This week begins the eight day celebration of Succot – also called the Feast of Tabernacles, Booths or Indwelling. The eight day festival prescribed in the book of Leviticus calls for the people of God to dwell in temporary booths constructed from the branches of various trees. These succot (the plural word of the singular succah, meaning booth) look back to the temporary dwelling places of the Israelites during their journey in the wilderness for 40 years following their exodus from Egypt. The roof of the succah is purposefully constructed with gaps between its branches so that the indwellers may gaze into the evening sky and consider the heavens, the work of God’s finger, the moon and stars which He has ordained. Such meditation in light of the fragile construction of the succah provides a striking contrast between the constancy of our eternal God and the changeability of feeble mankind. It provides a reminder of the transitory nature of life on earth, and as such stands in contrast to a future, final and eternal resting place where God and man dwell together forever. The book of Revelation chapter 7 prophesies this future time describing an innumerable assembly from every tribe, tongue and nation standing in white robes alongside the angels, waving palm branches before the throne offering eternal praises to our God and King. At that time there will no longer be any need for a call or invitation to worship, as praise will be the spontaneous outburst of a people who see and know their God.
Psalm 8 is the Psalter’s first actual praise hymn, and unlike all of the other praise psalms, Psalm 8 addresses God and God alone; there is no invitation or call for man to praise, nor is there any “because” clause offering any reasons to praise. It is perhaps the closest example of heavenly praise that we have example of in the Psalter, yet it is offered from earth. It teaches us that we must approach the throne of God with the utmost humility (vs. 3-4), but more than this it reveals to us that man is remembered and visited by God! It demonstrates that we, as His children and babes and sucklings, may without presumption expect God to hear us and take pleasure in our praises!
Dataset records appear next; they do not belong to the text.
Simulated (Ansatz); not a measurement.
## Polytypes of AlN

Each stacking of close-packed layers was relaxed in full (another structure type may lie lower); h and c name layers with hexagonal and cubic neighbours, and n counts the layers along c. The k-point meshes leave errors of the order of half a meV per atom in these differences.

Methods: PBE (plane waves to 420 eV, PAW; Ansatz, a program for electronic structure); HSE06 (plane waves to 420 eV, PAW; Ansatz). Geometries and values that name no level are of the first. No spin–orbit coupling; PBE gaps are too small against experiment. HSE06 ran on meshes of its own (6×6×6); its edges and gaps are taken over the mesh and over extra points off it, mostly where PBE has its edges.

It is interesting that scholars suggest that the eighth Psalm was used in the Feast of Tabernacles liturgy to celebrate and worship God as Creator, recognizing that God’s creation helps us to understand the importance of our relationship with Him on earth. Psalm 8 paints a picture that belongs to earth in this age, yet it does so with great optimism. It links creation with present experience and reflects upon promises that still hold – what God intended humanity to be, what they are in Christ and what they will be in the consummation – God will complete His specific plan for man despite his fall. Like the eight day Feast of Tabernacles, the eighth Psalm looks at the eternality of God from the standpoint of human weakness and concludes that God still holds majestic power in all the earth (vss.1 & 9).
This week take one evening to spend outside, read Psalm 8 while gazing into the heavens and meditating upon God’s handiwork. Consider the privilege that He has given to you to be a part of His universe. Realize and reflect on the idea that as vast as the universe is, God is infinitely superior and more majestic. Oh Lord our Lord, how excellent is your Name in all the earth!